LAS VEGAS (AP) -- Former
football legend O.J. Simpson became a free man Sunday after serving nine
years for a botched hotel room heist that brought the conviction and
prison time he avoided after his 1995 acquittal in the killings of his
ex-wife and her friend.
Simpson was released at 12:08 a.m. PDT from Lovelock Correctional Center
in northern Nevada, state prisons spokeswoman Brooke Keast told The
Associated Press. She said she didn’t know immediately where Simpson was
headed in his first hours of freedom, adding an unidentified driver met
him and took him to an undisclosed location.
“I don’t have any information on where he’s going,” said Keast, who
watched Simpson in blue jeans, denim jacket and ball cap signing
documents before his release. Her department released a brief video on
social media of Simpson being told to “come on out” by a prison staffer.
He responded “OK,” walked through an open door, and the video then cut
to a nighttime street — apparently the prison exterior.
Tom Scotto, a Simpson friend who lives in Naples, Florida, said by text
message that he was with Simpson after his release. Scotto didn’t
respond to questions about where they were going or whether Simpson’s
sister, Shirley Baker of Sacramento, California, or his daughter,
Arnelle Simpson of Fresno, California, were with him.

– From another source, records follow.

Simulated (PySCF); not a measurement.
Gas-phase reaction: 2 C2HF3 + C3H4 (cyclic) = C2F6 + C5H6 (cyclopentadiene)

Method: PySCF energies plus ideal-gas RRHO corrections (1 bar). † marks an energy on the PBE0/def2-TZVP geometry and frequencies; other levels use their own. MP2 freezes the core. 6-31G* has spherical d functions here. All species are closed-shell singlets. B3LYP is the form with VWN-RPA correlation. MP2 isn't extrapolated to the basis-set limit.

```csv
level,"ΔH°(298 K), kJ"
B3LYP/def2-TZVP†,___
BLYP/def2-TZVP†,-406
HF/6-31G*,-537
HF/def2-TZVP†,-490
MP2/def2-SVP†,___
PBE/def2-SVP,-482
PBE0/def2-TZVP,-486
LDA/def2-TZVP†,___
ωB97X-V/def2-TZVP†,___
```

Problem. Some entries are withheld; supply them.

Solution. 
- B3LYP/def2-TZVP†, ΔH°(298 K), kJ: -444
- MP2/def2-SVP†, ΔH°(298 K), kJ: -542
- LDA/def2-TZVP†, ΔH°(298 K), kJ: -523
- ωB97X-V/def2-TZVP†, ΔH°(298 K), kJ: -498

The three had attended Simpson’s parole hearing in July at the same
prison where Simpson spent his prison term and was released just minutes
into the first day a parole board set for his possible release.
Simpson has said he wanted to move back to Florida, where he lived
before his armed robbery conviction in Las Vegas in a September 2007
confrontation with two sports memorabilia dealers. But Florida prison
officials said documents weren’t filed, and the state attorney general
says she doesn’t want Simpson to live in the state.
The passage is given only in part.